News release: 3rd February 2026

New commission to respond to one of Western Europe’s most significant Roman textile collections

The Vindolanda Trust is delighted to announce Susie MacMurray as its  2026 artist-in-residence. Working in close dialogue with Vindolanda’s remarkable Roman textile collection, MacMurray will research and develop a new temporary artwork to be  exhibited at Vindolanda in Autumn/ Winter 2026. 

Vindolanda is home to the largest collection of Roman textiles in Western Europe. Woven almost exclusively from the wool of northern sheep, the collection includes a wide range of textile fragments alongside tools in textile production, including bone and wooden weaving combs, needles and spindle whorls. Among the most rare and fragile objects are woven items made from a local plant called hair moss (Polytrichum commune). With its strong, hair-like fibres, hair moss was ideally suited for use in different types of woven objects. One of  Vindolanda’s most exceptional discoveries is a wig (or possibly a hat) featuring a complex woven cap and long, loose strands that fall to shade the face. 

Pioneering climate research, conducted in collaboration with Teesside University, is advancing the Trust’s textile research; using data collected from probes in the ground, the Trust is analysing how changing environmental conditions impact processes of organic decomposition, providing a new and scientific lens to study its textile materials and conservation practices.

During her residency at Vindolanda, MacMurray with be given exclusive access to the textile collection and the Trust’s ongoing archaeological and climate research. Reflecting the opportunity, she said:

“I am fascinated by how the layers of materials and history have built up at Vindolanda and lain like so many sleeping (not necessarily linear) multicultural stories, waiting to be teased out and pieced together. I am struck that the work of an archaeologist might be a little bit like my process as an artist.  Explorers, picking away at the world, peeling things apart, puzzling physical clues and ideas together. Revealing things and trying ultimately to understand a bit better what it is to be human through what we uncover”. 

MacMurray’s artistic practice incorporates sculpture, site specific installation and drawing, with an exploration of materials at the core. As a former professional classical musician, MacMurray is drawn to interrogate the elements that shaped her as an orchestral performer. Themes of fragility and sensuality, immersion and the ephemerality, sit alongside processes of accumulation, layering and orchestration through repetition. Although MacMurray trained as a sculptor, the material repetition and layering in her work often place it in close dialogue with textile traditions. As MacMurray notes:

 “I am ultimately driven by curiosity and asking ‘what if?’. I am looking not only for new materials, but for new ways to handle, combine and manipulate the stuff that human bodies interact with.” 

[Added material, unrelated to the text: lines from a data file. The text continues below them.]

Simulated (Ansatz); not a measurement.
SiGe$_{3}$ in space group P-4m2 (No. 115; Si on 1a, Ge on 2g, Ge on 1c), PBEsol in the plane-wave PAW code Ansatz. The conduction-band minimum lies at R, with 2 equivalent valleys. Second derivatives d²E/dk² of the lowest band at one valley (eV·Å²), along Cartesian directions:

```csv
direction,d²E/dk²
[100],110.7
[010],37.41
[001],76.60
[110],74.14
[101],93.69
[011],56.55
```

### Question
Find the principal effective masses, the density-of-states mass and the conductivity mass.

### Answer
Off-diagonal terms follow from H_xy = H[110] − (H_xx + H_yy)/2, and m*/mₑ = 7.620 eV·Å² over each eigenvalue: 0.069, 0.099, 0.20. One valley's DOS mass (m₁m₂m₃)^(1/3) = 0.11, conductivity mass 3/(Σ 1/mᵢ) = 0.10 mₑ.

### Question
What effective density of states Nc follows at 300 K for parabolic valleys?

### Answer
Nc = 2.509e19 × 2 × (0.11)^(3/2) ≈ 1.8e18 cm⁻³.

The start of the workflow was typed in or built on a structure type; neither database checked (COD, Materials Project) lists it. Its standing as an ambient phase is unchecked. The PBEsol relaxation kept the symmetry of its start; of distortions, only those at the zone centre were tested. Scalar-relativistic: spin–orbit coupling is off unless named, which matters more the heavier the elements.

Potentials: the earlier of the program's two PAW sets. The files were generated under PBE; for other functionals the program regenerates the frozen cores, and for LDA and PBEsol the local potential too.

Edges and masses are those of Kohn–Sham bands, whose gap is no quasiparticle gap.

MacMurray’s residency is part of the Vindolanda Trust’s residency programme, The Land We Walk On. Living and working from the Trust’s heritage sites, artists are invited to undertake research and make new work informed by the Trust’s collections and climate research.

 “Hosting contemporary artists at Vindolanda allows us to see our site and research through new and exciting perspectives,” said Morag Iles, Contemporary Art Curator at the Vindolanda Trust. “It enables us to ask different questions and connect with our collection in new ways.”

The Land We Walk On is generously supported by The John Ellerman Foundation, Arts Council England, and Newcastle University.

For more information, visit www.vindolanda.com or contact:
Press Contact: Sonya Galloway [email protected]


Notes to Editors:


The Vindolanda Trust 

The Vindolanda Trust is an independent archaeological charitable trust, founded in 1970. The Vindolanda Trust does not receive any annual funding and relies on the visitors to both Roman Vindolanda and the Roman Army Museum to fund its archaeological, conservation and education work. 

Roman Vindolanda and the Roman Army Museum are both situated in the heart of the Hadrian’s Wall World Heritage Site, Roman Vindolanda is just to the north of the village of Bardon Mill and the Roman Army Museum is next to the village of Greenhead and the adjacent Magna Fort. 

Roman Vindolanda is regarded as the most exciting archaeological site in Europe with its wealth of archaeological remains and ongoing excavations. Vindolanda is home to the world famous Vindolanda Writing Tablets, voted as Britain’s top archaeological treasure by the British Museum, these thin handwritten wooden notes have revealed an astonishing amount of first-hand information from the people who lived at this site 2000 years ago. The Vindolanda Trust has been awarded Designation, a mark of distinction celebrating the national importance of the collection.